By conference participants, Luis Malik and Mark Friedman of the LA Hands Off Cuba Committee
Havana- At the closing session of the V International Conference, “For the Balance of the World,” on Jan. 28, Cuban President Miguel Diaz-Canel repeated the need for international solidarity and the promotion of dialogue to resolve conflicts worldwide.
The solidarity that we have given and submitted as an inalienable value and principle of the Revolution could not be blocked, just as the peoples’ awareness cannot be blocked, Diaz-Canel said in Spanish. “Let us insist on the most difficult task: balancing the world.”
In his closing speech, he also highlighted how the deep faith in the ideals and the truth as a guide allowed Cuba’s national hero, José Julián Martí Pérez, and founder of the Cuban Revolution, Fidel Castro, to build the revolution and sustain it.
“We are obliged to build a balanced world where diversity is respected, [is] truly democratic, [is] ecologically sustainable, [is] socially just, and where the sovereignty of nations is affirmed,” Diaz-Canel said. “They both spoke and wrote tirelessly for their contemporaries and ours, for their time and this one. Let us insist, then, on the most difficult task and the one to which they devoted all their energies: to balance the world.”
The president of the island nation noted that special attention needs to be paid to the climate crisis caused by humanity’s irresponsible and ruthless depletion of our planet’s resources — a depletion carried out by large corporations with the suicidal complicity of the ruling elites.
The three-day conference commemorated the 170th anniversary of José Julián Mart Reportback-from-Cuba-Conference-Towards-a-Balance-of-the-World.-2í Pérez’s birth, with more than 1,100 delegates from 86 countries in attendance.
The conference included several hundred workshops, including those regarding the ideas and application of José Martí as well as efforts to end the US blockade of Cuba. There were also youth workshops and labor and climate change presentations from delegates around the world.
Special attendees at the conference include The author of Fidel & Religion: Conversations with Frei Betto on Marxism & Liberation Theology, Frei Betto. The book was a product of an intimate 23-hour dialogue between Fidel Castro and Brazilian liberation theologist Frei Betto, this was a Simon & Schuster bestseller in the 1980s. Here Castro speaks candidly about his views on religion and his education in elite Catholic colleges, offering an insight into the man behind the beard.
One of the Cuban Five and Director of the Institute for Friendship of the Peoples, Fernando Gonzalez Llort.
A delegation from the United States included members of LA Hands Off Cuba, the Cuba and Venezuela solidarity committee that organizes caravans with Puentes De Amor out of Miami, Gail Walker from IFCO/Pastors for Peace, Manolo De Los Santos from People’s Forum and a few academics.
Delegations from across the world reported on the political and economic developments in their country.

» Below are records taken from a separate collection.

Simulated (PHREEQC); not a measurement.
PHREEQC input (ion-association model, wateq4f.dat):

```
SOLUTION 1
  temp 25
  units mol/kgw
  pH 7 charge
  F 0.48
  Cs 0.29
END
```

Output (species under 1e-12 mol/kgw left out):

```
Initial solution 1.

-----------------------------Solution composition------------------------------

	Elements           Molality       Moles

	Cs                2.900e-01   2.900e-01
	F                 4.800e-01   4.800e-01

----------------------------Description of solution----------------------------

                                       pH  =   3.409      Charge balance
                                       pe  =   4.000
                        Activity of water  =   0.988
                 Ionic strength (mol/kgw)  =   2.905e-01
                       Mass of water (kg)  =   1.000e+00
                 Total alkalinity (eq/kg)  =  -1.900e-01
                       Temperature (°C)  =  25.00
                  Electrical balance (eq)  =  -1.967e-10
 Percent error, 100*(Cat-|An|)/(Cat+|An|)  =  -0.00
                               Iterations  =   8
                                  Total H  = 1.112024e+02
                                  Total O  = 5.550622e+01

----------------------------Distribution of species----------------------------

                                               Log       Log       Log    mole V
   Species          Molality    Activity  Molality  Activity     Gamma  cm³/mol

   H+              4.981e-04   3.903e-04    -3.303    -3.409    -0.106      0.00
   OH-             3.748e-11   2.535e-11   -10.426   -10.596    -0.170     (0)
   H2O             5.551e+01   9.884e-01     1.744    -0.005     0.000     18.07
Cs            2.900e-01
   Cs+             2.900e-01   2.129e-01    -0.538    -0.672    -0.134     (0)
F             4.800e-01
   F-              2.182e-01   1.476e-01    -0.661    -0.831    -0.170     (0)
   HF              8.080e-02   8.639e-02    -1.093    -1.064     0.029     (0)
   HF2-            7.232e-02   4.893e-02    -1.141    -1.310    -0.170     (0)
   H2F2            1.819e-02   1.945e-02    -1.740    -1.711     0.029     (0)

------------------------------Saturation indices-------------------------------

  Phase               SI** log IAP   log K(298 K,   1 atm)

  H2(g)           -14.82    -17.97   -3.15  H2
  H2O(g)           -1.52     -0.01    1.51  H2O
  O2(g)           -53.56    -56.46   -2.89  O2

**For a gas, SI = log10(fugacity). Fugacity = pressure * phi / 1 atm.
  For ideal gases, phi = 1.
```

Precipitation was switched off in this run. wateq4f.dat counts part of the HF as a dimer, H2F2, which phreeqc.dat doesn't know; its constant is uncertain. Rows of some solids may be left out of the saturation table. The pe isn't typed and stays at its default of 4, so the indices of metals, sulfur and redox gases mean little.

The vice president of Bolivia, David Choquehuanca, addressed the conference and discussed US sanctions and harassment of Bolivia’s government.
While US sanctions and the listing of Cuba on the US State Department’s list of state sponsors of terrorism have caused the island nation to suffer tremendously, those who attended the conference stood overwhelmingly in solidarity with Cuba and for normalized relations with the US.
Not only did the workshops reflect the spirit of the conference, but the 10,000-plus youth march reflected the passion with which Cuban youth are willing to defend the Revolution. Speakers included Julio Emilio Morejón Perez, president of the Federation University Students (FEU), former president Raúl Castro Ruz, Miguel Díaz-Canel Bermúdez, Secretary of the Central Committee of the Party and President of the Republic Esteban Lazo Hernandez, President of the National Poder Popular and others.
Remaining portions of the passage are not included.